It is unquestionable that UK’s arms sales have helped fuel this harm.
In March 2016, for instance, the UK Foreign and Commonwealth Office confirmed that, as part of Operation Decisive Storm: “UK-built and licensed Typhoon and Tornado aircraft from the Royal Saudi Air Force have been deployed on combat missions in the Yemen campaign. UK-sourced weapons have also been used. In addition, we have in the past supplied the UAE with PGM 500 precision-guided bombs (also known as the Hakim 2) that have also been used in the conflict.” The Hakim bomb is notable for having caused several civilian fatalities in Yemen. In September 2015, human rights researchers examined weapon remnants at a strike zone in Sana’a Governate and identified the munition as a PGM-500 ‘Hakim’.
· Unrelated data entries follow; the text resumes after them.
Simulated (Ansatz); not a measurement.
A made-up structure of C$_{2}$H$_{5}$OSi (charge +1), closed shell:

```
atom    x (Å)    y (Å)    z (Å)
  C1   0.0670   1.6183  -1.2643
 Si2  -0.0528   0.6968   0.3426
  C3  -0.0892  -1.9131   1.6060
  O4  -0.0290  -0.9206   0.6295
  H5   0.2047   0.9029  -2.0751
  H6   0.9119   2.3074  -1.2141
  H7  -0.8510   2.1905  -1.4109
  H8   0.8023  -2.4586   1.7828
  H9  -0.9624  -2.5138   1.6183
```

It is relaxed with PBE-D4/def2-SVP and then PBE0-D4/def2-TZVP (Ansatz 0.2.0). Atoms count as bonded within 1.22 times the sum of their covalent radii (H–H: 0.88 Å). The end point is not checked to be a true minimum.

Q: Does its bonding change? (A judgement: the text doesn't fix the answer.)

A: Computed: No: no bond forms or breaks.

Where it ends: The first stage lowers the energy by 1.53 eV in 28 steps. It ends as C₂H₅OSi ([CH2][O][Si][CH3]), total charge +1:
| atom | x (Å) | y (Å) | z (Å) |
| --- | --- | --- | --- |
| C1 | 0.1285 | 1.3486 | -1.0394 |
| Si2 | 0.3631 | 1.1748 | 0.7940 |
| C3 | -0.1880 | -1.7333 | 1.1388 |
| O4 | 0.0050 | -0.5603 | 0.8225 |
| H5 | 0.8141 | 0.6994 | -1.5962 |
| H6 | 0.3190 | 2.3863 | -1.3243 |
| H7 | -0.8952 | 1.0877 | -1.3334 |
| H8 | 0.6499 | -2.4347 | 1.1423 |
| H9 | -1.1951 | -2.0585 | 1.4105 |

Such evidence, combined with the Court decision today, poses major questions as to the judgement of Conservative leadership front-runner Boris Johnson. In 2016, the then Foreign Secretary recommended the UK sell British-made bomb parts to Saudi Arabia, only days after a Saudi-led airstrike on a potato factory killed 14 people in Yemen.
Other concerns are also raised about the competency of Graham Jones MP, the Chair of the Control Arms Export Committee, a body tasked with the oversight of export licenses. Jones has said that “NGOs and loony leftwing organisations” misunderstand the problem in Yemen, and that the humanitarian crisis there is not about foreign airstrikes, but economic collapse and internal militia. He has also written that he finds it “impossible to agree” that it is unethical that the UK continues to sell arms to Saudi Arabia.
Thursday’s court ruling may have wider implications too. It is of note that, between 2008 and 2017, arms exports have been granted to 29 of the 30 countries on the UK's own human rights “priority countries list” (all with the exception of North Korea). If the UK government has failed to address fully concerns about human rights abuses from its arms licences to Saudi Arabia, then what about the other 28 countries it has granted arms export licenses to, despite its own reservations about those countries’ human rights records?
The looming cliff-edge of Brexit, though, means there is little political appetite to curb UK arms exports. The value of such UK arms licensed to human rights abusing regimes and dictatorships has increased by almost one third since the referendum. And Dr Liam Fox has recently visited Bahrain, Oman, Kuwait and the United Arab Emirates - all regimes listed on the Department of International Trade’s own “priority markets” for arms exports.
So, while this ruling today may be a victory for human rights campaigners, with Britain’s trading future in the balance, it is unlikely it will be applauded by those who promise a glorious post-Brexit trading future for Britain. One unshackled from the very humanitarian constraints on the arms trade that the EU imposes.